I want to get the titles from the document. There are two types of titles; the title for the document and the job title. It would be nice if the two elements had different names but such is life. The easiest standard way to do this in Python 2.5 is with the built-in ElementTree module:

>>> import xml.etree.ElementTree 
>>> from xml.etree import ElementTree as ET
>>> tree = ET.parse(f)
>>> tree.findall("person/title")
[<Element title at 1094b20>, <Element title at 1094c10>]
>>> for title in tree.findall("person/title"):
...   print repr(title.text)
... 
'Porch Light Switcher'
'Bottle Washer, 3rd class'
>>> 

This is fine for small data. What if I want to parse a huge document? In this case, suppose I had 100,000 people working for me, each with a set of standardized fields of 10K each. That's not realistic. A better example is where I had to parse bibliographic records from a large (140MB) PubMed file. I expect most people reading this have needed to parse large data-oriented XML files. (By "data-oriented" I mean files containing many records with very similar internal structures.)

SAX processing

Traditionally there are two ways to process XML: SAX-style, with callbacks for each event, and DOM-style, building a single data structure representing the entire XML file. These are not the only ways and I'll discuss some hybrid approaches in a bit. ElementTree is DOM-style and reads everything into memory. If there's a large file then the traditional answer is to be SAX oriented. Here's the above code rewritten for SAX.

>>> from xml.sax import handler  
>>> class ShowPeopleTitle(handler.ContentHandler):
...   def startDocument(self):
...     self.where = []
...     self.in_person_title = False
...   def startElement(self, tag, attrs):
...     self.where.append(tag)
...     if self.where[-2:] == ["person", "title"]:
...       self.in_person_title = True
...       self.text = ""  
...   def characters(self, s):
...       if self.in_person_title:
...         self.text = self.text + s
...   def endElement(self, tag):       
...     if self.where[-2:] == ["person", "title"]:
...       print repr(self.text)
...       del self.text
...       self.in_person_title = False
...     del self.where[-1]
... 
>>> import xml.sax
>>> show = ShowPeopleTitle()
>>> f.seek(0)
>>> xml.sax.parse(f, show)
u'Porch Light Switcher'
u'Bottle Washer, 3rd class'
>>> 
A scary thing is I wrote the ShowPeopleTitle without rewrite. I got it right on the first attempt. I have a parser-generator named Martel which generated SAX events. I spent a lot of time writing callback handlers for it.

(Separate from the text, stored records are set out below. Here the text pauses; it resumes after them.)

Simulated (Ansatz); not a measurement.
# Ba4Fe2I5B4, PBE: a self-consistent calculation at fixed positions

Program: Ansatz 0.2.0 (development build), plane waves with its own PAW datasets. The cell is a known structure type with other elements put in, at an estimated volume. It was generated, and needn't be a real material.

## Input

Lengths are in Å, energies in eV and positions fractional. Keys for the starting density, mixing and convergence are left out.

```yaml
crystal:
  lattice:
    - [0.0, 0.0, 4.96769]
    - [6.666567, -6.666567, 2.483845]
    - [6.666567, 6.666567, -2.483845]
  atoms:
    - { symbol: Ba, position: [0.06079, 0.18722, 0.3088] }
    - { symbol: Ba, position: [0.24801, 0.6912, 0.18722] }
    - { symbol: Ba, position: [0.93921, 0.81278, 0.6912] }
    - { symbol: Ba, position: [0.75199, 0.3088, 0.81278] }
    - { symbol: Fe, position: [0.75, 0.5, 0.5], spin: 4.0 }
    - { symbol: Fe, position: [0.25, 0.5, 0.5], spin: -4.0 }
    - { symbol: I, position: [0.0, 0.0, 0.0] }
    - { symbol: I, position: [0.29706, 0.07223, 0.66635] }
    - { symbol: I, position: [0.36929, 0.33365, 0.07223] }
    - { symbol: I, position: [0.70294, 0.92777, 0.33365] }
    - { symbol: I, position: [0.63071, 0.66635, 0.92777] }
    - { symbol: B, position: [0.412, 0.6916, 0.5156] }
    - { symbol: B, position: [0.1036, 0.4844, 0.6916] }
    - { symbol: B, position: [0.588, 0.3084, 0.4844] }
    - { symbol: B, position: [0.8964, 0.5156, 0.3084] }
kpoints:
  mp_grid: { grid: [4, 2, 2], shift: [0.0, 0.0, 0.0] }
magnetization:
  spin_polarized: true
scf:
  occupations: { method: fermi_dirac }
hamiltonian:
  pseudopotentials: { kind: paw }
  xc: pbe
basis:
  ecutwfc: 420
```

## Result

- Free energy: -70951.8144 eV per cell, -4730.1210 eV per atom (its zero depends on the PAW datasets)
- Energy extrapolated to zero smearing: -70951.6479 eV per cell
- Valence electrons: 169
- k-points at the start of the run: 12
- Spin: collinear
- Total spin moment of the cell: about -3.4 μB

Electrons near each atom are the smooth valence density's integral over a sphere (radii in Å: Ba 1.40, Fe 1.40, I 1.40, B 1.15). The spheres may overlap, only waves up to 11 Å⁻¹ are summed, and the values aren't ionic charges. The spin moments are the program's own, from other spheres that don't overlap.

Most people don't like callbacks. They are harder to think about and it feels like your software is no longer in control of things. I think that's one reason why people feel uncomfortable with Twisted. There are some use problems with how SAX does callbacks. You can have only one handler attached to the processor, which makes it tricker to have specialized for different parts of the document. (You have to implement an intermediate dispatcher.) If you have multiple handlers then each has to listen to and ignore essentially all of the events, causing a rather large performance hit.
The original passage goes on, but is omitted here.